[TUHS] The origin of /home

Grant Taylor gtaylor at tnetconsulting.net
Thu Oct 11 03:08:58 AEST 2018

On 10/10/2018 08:43 AM, Norman Wilson wrote:
> The first UNIX system I ever used, ca. 1980, had users' home directories 
> in /u.  I suspect it was that way (as suggested in some earlier messages) 
> just for storage management: separate file system from /usr.

I sort of like /u because I'm lazy and it's shorter than /usr or /home. 

> I've carried /u around with me ever since to other systems I've set up 
> from scratch, except in my home environment where I've made a radical 
> departure: everything that isn't part of the base OS is in a tree 
> rooted at /con, so home directories are /con/u.  /con was `constant,' 
> inspired by /var, meaning stuff that should be preserved when the OS 
> is reinstalled--everything else should come from installation media or 
> configuration management.

Save for /etc, I like the spirit of /con.

> But in any case there's nothing especially novel about moving users' home 
> directories out of /usr, and since it's UNIX, nothing that says there has 
> to be any standard at all.

The wonderful thing about standards is that we have so many to choose from.

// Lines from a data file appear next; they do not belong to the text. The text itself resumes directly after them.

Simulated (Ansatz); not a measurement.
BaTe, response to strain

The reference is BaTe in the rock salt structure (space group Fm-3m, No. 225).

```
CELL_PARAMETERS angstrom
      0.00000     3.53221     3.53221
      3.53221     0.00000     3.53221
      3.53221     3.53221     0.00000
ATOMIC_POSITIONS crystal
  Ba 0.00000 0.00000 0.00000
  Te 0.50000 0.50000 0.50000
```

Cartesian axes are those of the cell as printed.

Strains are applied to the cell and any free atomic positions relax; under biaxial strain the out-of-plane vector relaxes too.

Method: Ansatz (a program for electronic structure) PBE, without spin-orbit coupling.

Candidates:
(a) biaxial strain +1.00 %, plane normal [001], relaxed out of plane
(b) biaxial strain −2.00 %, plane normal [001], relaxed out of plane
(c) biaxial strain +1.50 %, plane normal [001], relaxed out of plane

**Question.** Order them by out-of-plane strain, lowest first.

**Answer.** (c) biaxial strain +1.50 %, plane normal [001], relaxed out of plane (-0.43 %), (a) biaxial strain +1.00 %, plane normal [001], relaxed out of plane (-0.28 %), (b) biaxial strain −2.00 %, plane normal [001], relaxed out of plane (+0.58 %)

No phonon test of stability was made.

> On the systems I am currently paid to help run, most users have 
> home-directory names like /h/u12/c4/00/c4ntest.  There is no attempt to 
> glue together a single name hierarchy; we have in excess of 17000 users 
> so that would be something of a mess.  (I guess enormous directories 
> aren't the resource pigs they used to be,

I don't know if it's still the performance penalty that it used to be, 
or if the systems are just faster and / or better and overcoming said 
performance penalty of big directories.

> though symlinks are just as bad as they have ever been.)

Would you please elaborate on what you mean by that?

> There's the ~user shell syntax for those who like that; I don't, but 
> I have a little shell script in my personal bin directory so I can do 
> things like ls `home c4ntest`; it all just works.

I use tilde somewhat frequently, particularly when I want to manipulate 
contents from someone else's home directory.  (Usually copy something 
from my directory elsewhere when running as root.  I.e. scp a file to my 
home, then move said file to where it belongs, which my normal user 
can't write to.)

I've done some other things like your "home" script (or variables).  But 
I found them lacking when wanting to do file manipulations like above.

> I once thought of writing a paper entitled `/usr and /etc considered 
> harmful,' in which I would have proposed:

I would be interested in reading such a paper.

> a.  It no longer matters a whit whether the (real) root file system can 
> fit into a 5MB slice of the disk or the like, so just merge everything 
> that spilled into /usr in the tiny-disk days back into the root where 
> it belongs.

Are you talking about just things like /usr ~> /home or all other 
mounted file systems too?

I still see a reason to have other files systems, particularly if they 
come from block devices with different storage criteria.  I.e. RAID 1 
for root, RAID 5 for user data, RAID 0 for news spool & HTTP cache, etc.

> b.  /etc is largely junk.  Executables have long since moved into /sbin. 
> Pretty much everything else that's there belongs (according to the 
> original scheme, not the latter-day complications inflicted by those 
> who didn't understand) in /lib.

I never liked executable (think binaries vs scripts) in /etc or /lib. 
Maybe it's just my ignorance.

I've never had a really good grasp on the difference between bin and 
sbin.  Different people have different explanations.  Then there's 
Solaris sym-linking /bin to /usr/bin.

(I think) I get the /{bin,lib,…} vs /usr/{bin,lib,…} vs 
/usr/local/{bin,lib,…}.  At least / being what's required to boot strap 
and bring the system up to run level 1 (or comparable).  Then /usr being 
the rest of the things installed by the OS vendor.  With /usr/local 
being where the site would install all of their customizations.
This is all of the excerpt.